New Csound Tools for Real-time Spectral Processing.
Richard Dobson, August 2001

pvsinfo,pvsanal,pvsynth,pvsadsyn,pvsfread,pvscross,pvsmaska,pvsftw,pvsftr


Introduction.


With these opcodes, two new core facilities are added to Csound. They
offer improved audio quality, and fast performance, enabling
high-quality analysis and resynthesis (together with transformations)
to be applied in real-time to live signals. The original Csound phase
vocoder remains unaltered; the new opcodes use an entirely separate
set of functions based on "pvoc.c" in the CARL distribution, written
by Mark Dolson. The Csound dnoise and srconv utilities (also by
Dolson, from CARL) also use this pvoc engine.  CARL pvoc is also the
basis for the phase vocoder included in the Composers Desktop
Project.. A few small but important modifications have been made to
the original CARL code to support real-time streaming.

Primary facilities.

(1) support for the new PVOC-EX analysis file format. This is a fully
portable (cross-platform) open file format, supporting three analysis
formats, and multi-channel signals. Currently only the standard
amplitude+frequency format has been implemented in the opcodes, but
the file format itself supports amplitude+phase and complex
(real-imaginary) formats. In addition to the new opcodes, the original
Csound pvoc opcodes have been extended (and thereby with enhanced
audio quality in some cases) to read PVOC-EX files as well as the
original (non-portable) format. Full details of the structure of a
PVOC-EX file are available via the website:

http://www.bath.ac.uk/~masjpf/NCD/researchdev/pvocex/pvocex.html

This site also gives details of the freely available console programs
pvocex and pvocex2 which can be used to create PVOC-EX files in all
supported formats.

(2) a new frequency-domain signal type, fully streamable, with 'f' as
the leading character.  In this document it is conveniently referred
to as an 'fsig'. Primary support for fsigs is provided by the opcodes
pvsanal and pvsynth, which perform conventional phase vocoder
overlap-add analysis and resynthesis, independently of the orchestra
control-rate. The only requirement is that the control-rate kr be
higher than or equal to the analysis rate, which can be expressed by
the requirement that ksmps <= overlap, where overlap is the distance
in samples between analysis frames, as specified for pvsanal. As
overlap is typically at least 128, and more usually 256, this is not
an onerous restriction in practice. The opcode pvsinfo can be used at
init time to acquire the properties of an fsig.

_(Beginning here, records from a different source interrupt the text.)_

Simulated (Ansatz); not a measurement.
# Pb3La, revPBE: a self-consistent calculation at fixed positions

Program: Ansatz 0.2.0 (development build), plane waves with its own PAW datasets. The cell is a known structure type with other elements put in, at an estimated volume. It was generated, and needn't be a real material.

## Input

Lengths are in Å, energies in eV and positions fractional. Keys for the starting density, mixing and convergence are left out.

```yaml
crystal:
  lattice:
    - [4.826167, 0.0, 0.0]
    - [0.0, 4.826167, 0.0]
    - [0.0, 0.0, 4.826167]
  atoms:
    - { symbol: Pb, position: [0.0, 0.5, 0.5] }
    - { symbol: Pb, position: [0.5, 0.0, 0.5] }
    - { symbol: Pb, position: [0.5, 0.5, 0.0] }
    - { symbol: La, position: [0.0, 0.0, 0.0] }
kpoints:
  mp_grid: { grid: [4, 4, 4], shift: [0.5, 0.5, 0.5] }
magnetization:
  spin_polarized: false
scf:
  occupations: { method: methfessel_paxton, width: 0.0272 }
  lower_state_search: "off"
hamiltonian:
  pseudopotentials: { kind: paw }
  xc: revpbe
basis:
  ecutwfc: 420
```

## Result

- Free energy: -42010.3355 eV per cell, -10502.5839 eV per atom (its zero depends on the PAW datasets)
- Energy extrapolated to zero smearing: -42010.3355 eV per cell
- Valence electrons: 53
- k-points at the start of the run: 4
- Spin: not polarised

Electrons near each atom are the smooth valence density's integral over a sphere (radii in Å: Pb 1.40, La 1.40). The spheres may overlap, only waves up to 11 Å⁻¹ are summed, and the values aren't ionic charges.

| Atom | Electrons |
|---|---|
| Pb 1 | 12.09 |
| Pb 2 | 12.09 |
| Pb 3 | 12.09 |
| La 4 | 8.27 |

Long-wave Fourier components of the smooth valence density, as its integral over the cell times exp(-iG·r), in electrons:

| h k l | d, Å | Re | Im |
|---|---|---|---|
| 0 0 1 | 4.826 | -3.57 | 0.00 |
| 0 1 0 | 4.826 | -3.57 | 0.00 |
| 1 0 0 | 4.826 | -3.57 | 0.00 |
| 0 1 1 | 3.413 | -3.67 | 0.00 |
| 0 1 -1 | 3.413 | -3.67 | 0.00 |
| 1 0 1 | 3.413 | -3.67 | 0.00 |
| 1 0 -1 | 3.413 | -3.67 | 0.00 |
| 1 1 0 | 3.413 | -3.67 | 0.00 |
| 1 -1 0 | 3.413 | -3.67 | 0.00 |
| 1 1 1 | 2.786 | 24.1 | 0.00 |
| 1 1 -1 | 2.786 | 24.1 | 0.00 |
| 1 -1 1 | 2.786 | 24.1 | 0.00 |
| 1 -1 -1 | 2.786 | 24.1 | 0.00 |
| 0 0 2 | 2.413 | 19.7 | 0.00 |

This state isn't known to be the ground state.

The fsig enables the nominal separation between the analysis and
resynthesis stages of the phase vocoder to be exposed to the Csound
programmer, so that not only can alternatives be employed for either
or both of these stages (not only oscillator-bank resynthesis, but
also the generation of synthetic fsig streams), but opcodes, operating
on the fsig stream, can themselves become more elemental. Thus the
fsig enables the creation of a true streaming plugin framework for
frequency domain signals. With the old pvoc opcodes, each opcode is
required to act as a resynthesiser, so that facilities such as pitch
scaling are duplicated in each opcode; and in many cases the opcodes
are parameter-rich. The separation of analysis and synthesis stages by
means of the fsig encourages the development of a wide range of simple
building-block opcodes implementing one or two functions, with which
more elaborate processes can be constructed.

This is very much a preliminary and experimental release, and it is
possible that the precise definition of the opcodes may change, in
response to user feedback. Also, clearly, many new possibilities for
opcodes are opened up; these factors may also have a retrospective
influence on the opcodes presented here.

Note that some opcode parameters currently have restricted or missing
implementation. This is at least in part in order to keep the opcodes
simple at this stage, and also because they highlight important design
issues on which no decision has yet been made, and on which opinions
from users are sought.

One important point about the new signal type is that because the
analysis rate is typically much lower than kr, new analysis frames are
not available on each k-cycle. Internally, the opcodes track ksmps,
and also maintain a frame counter, so that frames are read and written
at the correct times; this process is generally transparent to the
user. However, it means that k-rate signals only act on an fsig at the
analysis rate, not at each k-cycle.  The opocde pvsftw returns a
k-rate flag that is set when new fsig data is valid.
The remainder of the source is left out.